‘X.25 is a living network. There’ll be no end to improving the product.’
As part of a sporadic effort to stay abreast of what is new in high technology and the evolving society of the high-tech workplace, I called the other day on the leader of a team of people who are working to make it easier for computers to talk to one another.
Tim Tuttle, a quiet man with a self-effacing smile, is the director of a project at Micom Systems in Simi Valley that keeps about 50 people out in the distant reaches of X.25.
For the benefit of those who haven’t yet heard of this up-and-coming form of computer communication, X.25 is pronounced “X Dot Twenty-Five.”
To add anything else intelligent to the subject gets a little sticky.
Tuttle, who unfortunately does not have to expend a great deal of his creative energy explaining the essence of X.25 to the non-technical, described it over the phone as a packet-switching network.

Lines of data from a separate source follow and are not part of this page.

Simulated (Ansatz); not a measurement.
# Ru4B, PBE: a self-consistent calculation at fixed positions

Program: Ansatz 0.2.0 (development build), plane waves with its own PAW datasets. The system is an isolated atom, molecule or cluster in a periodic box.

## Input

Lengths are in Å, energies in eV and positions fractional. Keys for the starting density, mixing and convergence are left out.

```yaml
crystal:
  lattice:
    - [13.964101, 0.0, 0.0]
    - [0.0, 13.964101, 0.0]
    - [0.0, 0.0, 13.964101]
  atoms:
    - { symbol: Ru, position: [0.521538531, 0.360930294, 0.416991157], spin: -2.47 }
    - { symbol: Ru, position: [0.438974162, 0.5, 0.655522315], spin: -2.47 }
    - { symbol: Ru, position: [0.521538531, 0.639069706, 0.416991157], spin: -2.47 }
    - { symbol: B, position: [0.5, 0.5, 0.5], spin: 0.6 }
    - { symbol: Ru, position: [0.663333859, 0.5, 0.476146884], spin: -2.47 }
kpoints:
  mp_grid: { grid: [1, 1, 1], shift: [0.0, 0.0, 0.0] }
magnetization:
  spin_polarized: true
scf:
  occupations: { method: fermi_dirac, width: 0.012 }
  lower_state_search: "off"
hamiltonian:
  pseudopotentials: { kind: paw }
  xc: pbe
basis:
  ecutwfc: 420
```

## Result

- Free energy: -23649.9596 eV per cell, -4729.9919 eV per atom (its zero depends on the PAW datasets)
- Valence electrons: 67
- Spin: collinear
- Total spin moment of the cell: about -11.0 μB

A packet, he said, is a block of computer data--lots of little bits of electronic information, like the number and amount of a check or the name and date of birth of a felon.
A network is something like a telephone exchange. It requires a protocol, which provides the coded rules of the road that allow the bank record and the police record to zip through the exchange without crashing into each other.
Right now, Tuttle said, Europeans are better versed in X.25 than Americans because their close-knit community of nations needed standard data exchange between government agencies and businesses over a common network.
Here, Tuttle said, data networks have been built up company by company and agency by agency, using myriad protocols.
Micom, however, sees a growing need for existing computer networks and new ones to meet up and exchange data on a nationwide medium.
The company hopes to make X.25 that medium.
Some concepts just don’t come across over the phone. So I went to see Tuttle, also wanting to see what it looks like inside a company that is helping to lay the foundation for the worldwide exchange of banking records and crime reports.
Micom’s Simi Valley facility, which opened two years ago, is one of those massive, single-story blocks of buildings popping up like islands, each surrounded by a sea of parked cars, on the periphery of the Valley.
Summoned from deep within to the reception desk, Tuttle led me through a maze of wide, gray corridors.
Micom, which started with only a handful of workers in a small Valley plant in 1973, has retained an egalitarian flavor in the new plant, where 800 people now work. The executive suite gave way to the technicians’ quarters with no change of decor--steady gray walls with plum-colored doors.
Yet the architecture revealed a monastic approach to work instead of the wide-open, communal style found in many modern offices.
Tuttle’s own office stood at the end of a narrower inner hall with four or five cubicles on either side. Each cubicle belonged to a programmer working on the X.25 project.
Settled into his office, Tuttle took a crack at explaining what the programmers were up to.
“X.25 is a living network,” Tuttle said. “There will be no end to improving the product.”
Every four years, he said, the international X.25 governing body meets in Switzerland to review changes in the worldwide scope of data communications and write new specifications to keep the protocol in step.
Right now, he said, it is working on new specifications to improve the way X.25 works over satellite.
It also is designing a new version of the program to make X.25 work on IBM computers, which come with their own communications protocol, Tuttle said.
The programming department, he said, is only a small part of the X.25 team, which also has technical writers, product managers and a marketing staff.
The program itself isn’t what Micom sells. What Micom actually markets is a small box full of computer equipment.
Tuttle called it the “low-end” box. It attaches to a small network of computers and connects them to the world.
The program goes inside the box in the form of a small plastic module that Micom calls the “Feature Pack.”
Each kind of computer gets its own feature pack that translates its protocols into to those of X.25.
A couple of times our flights of pure thought were interrupted when the room’s fluorescent lights flickered and a small white pad on the wall started to spit like a cat.
Tuttle would frown back at it.
He said the pad is an electronic motion detector that automatically turns off his lights a few minutes after he leaves the room. If he sits too still, it gets confused and turns on and off.
That was a technology I could relate to better, I’m afraid, than I ever will to X.25.
Though he tried to stick to general, highly glossed-over descriptions, Tuttle at times was unable to cross the gap of understanding and lapsed into the terms of his trade.
When trying to describe the potential for X.25 in this country, he pointed out earnestly that there are 6 million BSC 3270s in this country right now.
I have no idea what they are. But I’m sure each one would be better with a Feature Pack.